Riedel is a 250 year-old family glassmaker, now in its tenth and eleventh generation, with ties that crossed through Russia after the second World War. Eighth generation Walter was taken prisoner in Czechoslovakia and the Riedel company became a state enterprise. Walter spent ten years in a Siberian camp, but was finally released to Austria in 1955. However, as the war ended, Walter’s son Claus had escaped by leaping from a train at the Brenner Pass in the Alps. He ended up in a village near Swarovski glass works and was taken in by them; the Swarovski family had learned the business from earlier generations of Riedels. Swarovski eventually bankrolled Claus to take over the bankrupt Tiroler Glashutte, today’s Riedel factory. By 1961, Riedel fine wine glasses were introduced and by 1973 they were researching the relationship between the shape of a glass and the wine it contains. Worldwide, Riedel has a virtual monopoly in this market.

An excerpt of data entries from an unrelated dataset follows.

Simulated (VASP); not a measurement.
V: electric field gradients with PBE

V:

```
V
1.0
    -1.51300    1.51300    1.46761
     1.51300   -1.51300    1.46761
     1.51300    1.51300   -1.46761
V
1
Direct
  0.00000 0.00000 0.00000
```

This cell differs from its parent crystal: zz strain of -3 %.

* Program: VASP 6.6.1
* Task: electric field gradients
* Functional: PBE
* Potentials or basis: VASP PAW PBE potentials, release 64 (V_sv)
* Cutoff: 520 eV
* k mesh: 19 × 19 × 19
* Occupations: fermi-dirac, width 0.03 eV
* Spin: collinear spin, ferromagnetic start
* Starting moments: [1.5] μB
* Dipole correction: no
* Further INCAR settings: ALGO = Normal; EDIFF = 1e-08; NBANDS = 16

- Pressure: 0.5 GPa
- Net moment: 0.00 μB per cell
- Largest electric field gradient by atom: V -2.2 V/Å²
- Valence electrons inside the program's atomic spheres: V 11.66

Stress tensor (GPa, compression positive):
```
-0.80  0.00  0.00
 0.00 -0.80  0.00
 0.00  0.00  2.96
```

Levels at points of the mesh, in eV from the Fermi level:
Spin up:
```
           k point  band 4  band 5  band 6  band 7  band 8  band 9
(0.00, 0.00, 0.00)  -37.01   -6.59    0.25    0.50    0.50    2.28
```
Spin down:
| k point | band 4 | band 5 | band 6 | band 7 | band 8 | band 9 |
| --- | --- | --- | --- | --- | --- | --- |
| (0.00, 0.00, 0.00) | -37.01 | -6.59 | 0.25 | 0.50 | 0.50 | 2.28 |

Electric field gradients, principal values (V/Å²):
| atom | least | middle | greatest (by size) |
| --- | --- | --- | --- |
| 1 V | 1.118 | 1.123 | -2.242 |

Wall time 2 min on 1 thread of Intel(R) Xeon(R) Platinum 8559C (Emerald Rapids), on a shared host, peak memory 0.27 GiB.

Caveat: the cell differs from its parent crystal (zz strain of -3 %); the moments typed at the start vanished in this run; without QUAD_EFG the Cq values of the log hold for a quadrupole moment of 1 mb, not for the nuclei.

We brought a big group of wine tasters to Vinum, over 35, and Dmitri Pinski, DP Trade’s proprietor had to find extra tables. The program was a regular presentation that DP Trade hosts in a classroom under the Vinum shop. Each place setting consisted of a paper placemat with 5 circles, one for each of five glasses. The first circle, Dmitri’s ‘Joker’ glass, was a typical wine glass used at most restaurants. The other circles, numbered 2 to 5, were set with Riedel’s Sauvignon Blanc, Chardonnay, Burgundy, and Bordeaux glasses respectively.
Dmitri selected four wines for the test, not the most expensive, but those he described as typical for the style. These were Montes Sauvignon Blanc Limited Selection 2005 (Chile – 22 Euro), Masciarelli Marina Svetic Chardonnay (Italy – 39 Euro), Domaine Leroy Burgundy 1998 (25 Euro), and Chateau Haut-Bages Monpelou 2000 (55 Euro).
The Sauvignon Blanc was poured, about 75ml for each of us in the appropriate Riedel glass. Dmitri gave our unruly group a difficult task – do nothing until instructed. Finally, the first instruction came – give the glass a swirl and sample the aroma of the wine. This wine provided a beautiful, full, fruity aroma, exactly what one would expect from a very good Sauvignon Blanc. Next we tasted, and the expectations from the aroma were fulfilled. Dmitri asked us to pour half of the remaining Sauvignon Blanc to the Joker and raise our Joker glasses for aroma and then taste. There was an audible stir in the group; the wonderful aroma we had experienced in the Riedel was completely missing, and the taste of the wine was flat. This was a revelation for most of us, and I was at the top of the list.
The placemat also had a diagram of the human tongue showing the location of sensory zones for tastes – sweet, bitter, salty and so on. Dmitri described the means that each glass delivers the unique combination of tastes for each wine to the tongue. Each shape also retains or spreads the aromas to the nose as one experiences the wine.
We continued the trial, through the Chardonnay, Burgundy and Bordeaux, with the same general results. In every instance, the results were roughly the same – the glass did make a difference, and by the end of the session most were convinced. Dmitri pointed out the obvious, “as you see, a bad glass can spoil any good wine, and this Joker is what you will find in some of the most expensive restaurants. A customer orders a $300 wine and it is spoiled by the glass.” He also added that, “a bad wine will show worse in a good glass.”
Dmitri’s wine shops, under the names Decanter, Magnum and Vinum, are a regular stop for preparation of the Passport wine tastings. They offer a good selection of wines, and not only those imported by DP Trade. DP Trade is also the importer of Australian PGA Pro Grant Dodd’s wines, which have become a favorite since our December wine tasting: (www.passportmagazine.ru/ article/372/). Dmitri also gave us some insights into the markup practices of restaurants. “The clever vary the markup from 1.5 to 5 depending on price; others just markup 3 to 5 times. As you know, in general, the markups in Moscow are high.”
There are three principal lines of Riedel glasses. The upper level or Sommelier is hand-blown glass at retail prices of around 2,900 rubles in Moscow. The second line is machine made Tirol crystal at about 900 rubles. The restaurant line is crystalline at about 400 rubles. I have not yet seen Riedel’s closest competitor, the German Spiegelau, in Moscow. But I have definitely added Riedel to my gift list – unfortunately the Defender of the Motherland holiday has just past and my birthday and Christmas is far off, so I will have to spring myself for a couple of the Riedel Syrah, Sauvignon Blanc, and Chardonnay glasses.